As humanity begins to recognise that the moral and ethical rules formed by the mind are insufficient, an aspiration arises to develop something that is eternal and perfected as a rule of action. This led to the development of scriptures that represented the wisdom of their time. Sri Aurobindo points out that inevitably they included a certain number of precepts that were bound to the time and culture within which they arose, while at the same time, they began to express what could be recognised as universal truths. “But two of the elements are evolutionary and valid for a time, mental constructions, human readings of the will of the Eternal; the third, attached and subdued to certain social and moral formulas, had to share the fortunes of its form.” This leads either to a rigidity that dooms that particular teaching or scripture to obsolescence or else it remains so narrowly formulated as to suppress the individual evolutionary urge. This represents a step beyond the moral and ethical rules, but it does not yet exhibit the freedom and plasticity required.
As with all progress, the change begins with the individual who then communicates the force of the idea or emotion to the society, which struggles over time to widen itself and adapt itself to a new insight. For this to occur, the individual must have a certain amount of unrestrained freedom. “The unrestrained indulgence of his outer impulses leads to anarchy and dissolution, but the suppression and coercion of his soul’s freedom by a fixed and mechanical rule spells stagnation or an inner death. Not this coercion or determination from outside, but the free discovery of his highest spirit and the truth of an eternal movement is the supreme thing that he has to discover.”
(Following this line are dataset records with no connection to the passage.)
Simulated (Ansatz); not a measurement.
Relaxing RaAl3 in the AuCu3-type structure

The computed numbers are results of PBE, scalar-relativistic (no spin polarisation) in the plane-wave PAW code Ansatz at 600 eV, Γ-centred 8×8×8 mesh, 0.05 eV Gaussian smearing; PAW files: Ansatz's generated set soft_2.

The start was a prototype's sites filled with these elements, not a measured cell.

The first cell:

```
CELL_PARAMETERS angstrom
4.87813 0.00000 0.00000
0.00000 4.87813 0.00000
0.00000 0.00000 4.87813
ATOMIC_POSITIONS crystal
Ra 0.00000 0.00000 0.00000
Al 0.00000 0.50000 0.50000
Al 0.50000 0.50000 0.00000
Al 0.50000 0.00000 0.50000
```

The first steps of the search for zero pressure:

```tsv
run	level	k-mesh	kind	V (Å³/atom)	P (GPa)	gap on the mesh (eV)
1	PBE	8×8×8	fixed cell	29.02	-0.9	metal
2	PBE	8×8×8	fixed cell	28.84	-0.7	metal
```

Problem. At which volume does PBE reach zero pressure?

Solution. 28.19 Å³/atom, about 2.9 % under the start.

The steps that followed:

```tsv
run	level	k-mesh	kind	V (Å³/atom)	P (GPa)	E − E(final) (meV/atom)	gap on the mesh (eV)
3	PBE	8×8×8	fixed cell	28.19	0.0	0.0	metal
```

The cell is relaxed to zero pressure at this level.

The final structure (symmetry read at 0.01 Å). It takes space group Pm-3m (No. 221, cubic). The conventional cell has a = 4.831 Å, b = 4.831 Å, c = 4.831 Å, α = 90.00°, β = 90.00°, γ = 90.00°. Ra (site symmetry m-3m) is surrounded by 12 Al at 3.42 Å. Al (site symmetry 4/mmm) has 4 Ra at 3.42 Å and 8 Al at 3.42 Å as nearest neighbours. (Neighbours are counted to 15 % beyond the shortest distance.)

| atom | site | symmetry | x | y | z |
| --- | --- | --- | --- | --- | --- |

The pattern of individual discovery followed by extension to the society also takes place with respect to the spiritual law. “The supreme law also must be discovered by the individual in his spirit. Then only, through a spiritual influence and not by the mental idea, can it be extended to others. A moral law can be imposed as a rule or an ideal on numbers of men who have not attained that level of consciousness or that fineness of mind and will and psychic sense in which it can become a reality to them and a living force. As an ideal it can be revered without any need of practice. As a rule it can be observed in its outsides even if the inner sense is missed altogether. The supramental and spiritual life cannot be mechanised in this way; it cannot be turned into a mental ideal or an external rule. It has its own great lines, but these must be made real, must be the workings of an active Power felt in the individual’s consciousness and the transcriptions of an eternal Truth powerful to transform mind, life and body.”
It is this spiritual force which can bring about true change in the individual and the society. “Only by our coming into constant touch with the divine Consciousness and its absolute Truth can some form of the conscious Divine, the dynamic Absolute, take up our earth-existence and transform its strife, stumbling, sufferings and falsities into an image of the supreme Light, Power and Ananda.”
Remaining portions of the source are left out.